A shoot in Saudi Arabia earlier this year took the intrepid photographer seven hours off road to a barren wasteland where the lunar-esque setting was used as the perfect backdrop to convey the extreme conditions in which a certain 4x4 range excels. More recently and closer to his base in London, Romney got his hands on the 50.6-megapixel EOS 5DS to test its performance against the industry standard medium-format cameras. The results were as dramatic as his Arabian adventure, although he had initial doubts.

“I was a little concerned because it seemed as if we were entering a megapixel race where quality could be sacrificed for pixel density. I was interested to see how Canon got round that issue,” he says. “I was also looking forward to having a camera that I could use for big, billboard-size ad images but with the ruggedness, user interface and lens options you get with the Canon brand. I was quite excited.”

© Dom Romney
© Dom Romney

Behind the scenes in the studio with the Volvo V40. Taken on a Canon EOS 5DS with an EF16-35mm f/2.8L II USM lens at 17mm; the exposure was 2 seconds at f/13, ISO 100.

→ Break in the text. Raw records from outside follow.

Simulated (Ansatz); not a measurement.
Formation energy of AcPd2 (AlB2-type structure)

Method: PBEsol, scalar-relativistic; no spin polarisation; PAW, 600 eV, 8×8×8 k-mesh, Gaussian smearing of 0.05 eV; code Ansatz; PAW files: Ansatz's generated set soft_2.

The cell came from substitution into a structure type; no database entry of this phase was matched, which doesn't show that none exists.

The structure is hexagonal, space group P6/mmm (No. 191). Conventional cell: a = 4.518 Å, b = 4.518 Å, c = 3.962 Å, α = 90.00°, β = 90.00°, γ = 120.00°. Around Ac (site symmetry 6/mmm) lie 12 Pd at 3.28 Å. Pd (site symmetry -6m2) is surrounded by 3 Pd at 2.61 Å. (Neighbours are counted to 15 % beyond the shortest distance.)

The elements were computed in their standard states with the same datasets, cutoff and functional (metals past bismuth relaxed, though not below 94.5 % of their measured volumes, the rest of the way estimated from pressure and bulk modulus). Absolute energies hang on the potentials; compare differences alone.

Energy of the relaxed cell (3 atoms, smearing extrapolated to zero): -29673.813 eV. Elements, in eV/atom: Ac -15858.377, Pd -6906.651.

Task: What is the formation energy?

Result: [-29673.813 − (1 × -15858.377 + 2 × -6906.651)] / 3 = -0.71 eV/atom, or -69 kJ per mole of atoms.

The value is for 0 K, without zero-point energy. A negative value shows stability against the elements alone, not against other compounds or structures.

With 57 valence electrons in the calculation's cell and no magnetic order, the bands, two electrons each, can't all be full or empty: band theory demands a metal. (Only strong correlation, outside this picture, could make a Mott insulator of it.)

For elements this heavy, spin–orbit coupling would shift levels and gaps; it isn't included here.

To test out the latest full-frame EOS 5DS, Romney ordered a Volvo V40 and booked a studio in Park Lane, London. The controlled environment would be the ideal place to familiarise himself with the new camera. Straight out of the box, the EOS 5DS made an impression. “I’ve only ever used EOS-1D series cameras,” he admits. “The EOS 5DS was the first camera I have held that feels like a 1D, which is the feeling I want. I like the big chunky grip because there is plenty to grab hold off when it’s damp.”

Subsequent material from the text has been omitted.